Data_Science_Capstone_Week_2A

Thomas J James

5/9/2021

output: pdf_document: default html_document: default —

Introduction

The Coursera Data Science Capstone - Milestone Report (aka, “the report”) is intended to give an introductory look at analyzing the SwiftKey data set and figuring out:

  1. What the data consists of, and
  2. Identifying the standard tools and models used for this type of data.

The report is then to be written in a clear, concise, style that a data scientist OR non-data scientist can understand and make sense of.

Purpose

The purpose of the report is a four-fold exploratory data analysis that will:

  1. Demonstrate that the data has been downloaded from Swiftkey (via Coursera) and successfully loaded into R.
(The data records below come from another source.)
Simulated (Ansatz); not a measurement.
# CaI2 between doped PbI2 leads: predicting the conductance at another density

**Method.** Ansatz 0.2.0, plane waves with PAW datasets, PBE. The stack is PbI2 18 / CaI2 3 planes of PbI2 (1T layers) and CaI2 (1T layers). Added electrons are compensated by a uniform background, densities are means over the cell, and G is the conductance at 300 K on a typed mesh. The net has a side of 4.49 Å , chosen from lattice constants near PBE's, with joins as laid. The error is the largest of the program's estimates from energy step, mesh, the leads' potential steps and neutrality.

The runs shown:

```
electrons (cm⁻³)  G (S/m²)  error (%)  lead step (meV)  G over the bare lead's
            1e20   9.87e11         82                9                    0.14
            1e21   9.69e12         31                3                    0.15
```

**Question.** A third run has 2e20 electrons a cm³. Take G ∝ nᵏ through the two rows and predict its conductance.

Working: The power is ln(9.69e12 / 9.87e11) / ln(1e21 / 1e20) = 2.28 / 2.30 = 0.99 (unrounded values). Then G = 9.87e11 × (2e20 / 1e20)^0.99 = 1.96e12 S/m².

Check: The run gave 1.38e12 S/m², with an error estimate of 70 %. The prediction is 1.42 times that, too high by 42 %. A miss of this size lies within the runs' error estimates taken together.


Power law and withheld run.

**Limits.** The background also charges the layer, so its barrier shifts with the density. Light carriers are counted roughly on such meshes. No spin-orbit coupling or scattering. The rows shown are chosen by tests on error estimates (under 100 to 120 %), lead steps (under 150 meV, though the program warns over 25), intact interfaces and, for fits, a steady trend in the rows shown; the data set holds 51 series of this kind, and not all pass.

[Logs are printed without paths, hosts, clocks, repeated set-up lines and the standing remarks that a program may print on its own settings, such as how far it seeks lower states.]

  2. Create a basic report of summary statistics about the data sets to include:

  1. Report any interesting findings about the data so far amassed.

  2. Present the basic plan behind creating a prediction algorithm and Shiny app from the data.

Load Data, Calculate Size, Word Count, and Summarize

The Swiftkey data consists of four datasets, each in a different language (one each in German, English, Russian, and Finnish), containing random:

  1. blog entries
  2. news entries
  3. twitter feeds

For this report, we will process the English data, and reference the German, Finnish, and Russian sets to possibly match foreign language characters and/or words embedded in the English data.

Download the data and unzip on Windows 10 PC

Coursera-SwiftKey extract all... 

Read the data into R from the connection (simple text files)

blog_entries<-readLines("C:/Users/tjame/Downloads/Coursera-SwiftKey/final/en_US/en_US.blogs.txt", skipNul = TRUE, warn= FALSE)
news_entries<-readLines("C:/Users/tjame/Downloads/Coursera-SwiftKey/final/en_US/en_US.news.txt", skipNul = TRUE, warn=FALSE)
twitter_feeds<-readLines("C:/Users/tjame/Downloads/Coursera-SwiftKey/final/en_US/en_US.twitter.txt", skipNul = TRUE, warn=FALSE)

Calculate the SIZE of the English dataset (in megabytes) and display

blog_entries_size<-file.info("C:/Users/tjame/Downloads/Coursera-SwiftKey/final/en_US/en_US.blogs.txt")$size/ 1024 ^ 2
news_entries_size<-file.info("C:/Users/tjame/Downloads/Coursera-SwiftKey/final/en_US/en_US.news.txt")$size/ 1024 ^ 2
twitter_feeds_size<-file.info("C:/Users/tjame/Downloads/Coursera-SwiftKey/final/en_US/en_US.twitter.txt")$size/ 1024 ^ 2
eng_data_set_size<-c(blog_entries_size,news_entries_size,twitter_feeds_size)
data_frame_size<-data.frame(eng_data_set_size)
names(data_frame_size)[1] <-"MBs"
row.names(data_frame_size) <- c("Blog entries", "News entries", "Twitter Feeds")
data_frame_size
##                    MBs
## Blog entries  200.4242
## News entries  196.2775
## Twitter Feeds 159.3641

Calculate the LINE COUNT of the English dataset and display

blog_entries_line_count<-length(blog_entries)
news_entries_line_count<-length(news_entries)
twitter_feeds_line_count<-length(twitter_feeds)
data_set_length <-c(blog_entries_line_count,news_entries_line_count, twitter_feeds_line_count)
eng_data_frame_line_count <-data.frame(data_set_length)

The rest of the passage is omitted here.